A Forbes article argues that smart cars may make drunk drivers more dangerous and common, at least for the near future.
The author believes technology is now creating an era of especially hazardous drunk driving that will continue until more advanced autonomous cars are common.
How autonomous is your car?
The Society of Automotive Engineers (now SAE International) invented a six-level scheme for car autonomy:
- Level 0 is the traditional car you need to accelerate or brake and steer constantly.
- Level 1 offers one type of help such as steering or speed control, but not more than one kind.
- Level 2 lets the car steer, brake and accelerate with the driver’s hands and feet ready to change lanes, avoid crashes, etc.
- Level 3 drives the car but alerts the driver if the car sees something it cannot handle.
- Level 4 is an almost driverless car that may need a driver for, for example, side roads but not highways.
- Level 5 is fully automated with no need for a driver except maybe to choose parking spots or the like.
Level 1 and 2 cars are increasingly popular and some Level 3s are now on the road. Levels 4 and 5 may be closer than we think as this article regarding Tesla’s “full self-driving” points out.
Drunk driving could be more tempting in a more advanced car
The columnist thinks Level 3 cars will “create a false impression for those in a drunken state of mind,” leading them to make their car the “designated driver.”
Another worry is automated cars encouraging more alcohol-impaired people to ride them home. Once in the car, the alcohol could trick them into thinking they are “good to drive.”
Cars may convince people to let them drive
Although the Forbes writer “wagers” his predictions will come true, good evidence for the dangers of mid-level automation is growing.
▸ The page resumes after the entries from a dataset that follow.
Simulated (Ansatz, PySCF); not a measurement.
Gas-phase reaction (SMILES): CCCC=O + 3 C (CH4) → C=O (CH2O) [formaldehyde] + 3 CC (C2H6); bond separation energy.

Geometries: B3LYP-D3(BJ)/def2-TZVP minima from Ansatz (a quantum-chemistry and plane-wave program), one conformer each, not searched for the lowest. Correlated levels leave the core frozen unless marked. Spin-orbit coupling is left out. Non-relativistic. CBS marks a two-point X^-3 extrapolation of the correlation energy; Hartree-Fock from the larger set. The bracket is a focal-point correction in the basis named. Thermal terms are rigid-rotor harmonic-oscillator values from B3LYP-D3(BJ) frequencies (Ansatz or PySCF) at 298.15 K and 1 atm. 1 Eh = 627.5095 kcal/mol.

The AAA Foundation released the results of its study of how real drivers act. It showed that certain features increasingly popular and available in Level 3 cars may spell trouble.
The cars bring on something called “automation complacency,” where we gradually allow machines to lull us into letting them do the job.
It happens even to the best of us. Well-trained professional airplane pilots, astronauts, surgeons and soldiers know the effects of automation complacency from years of experience.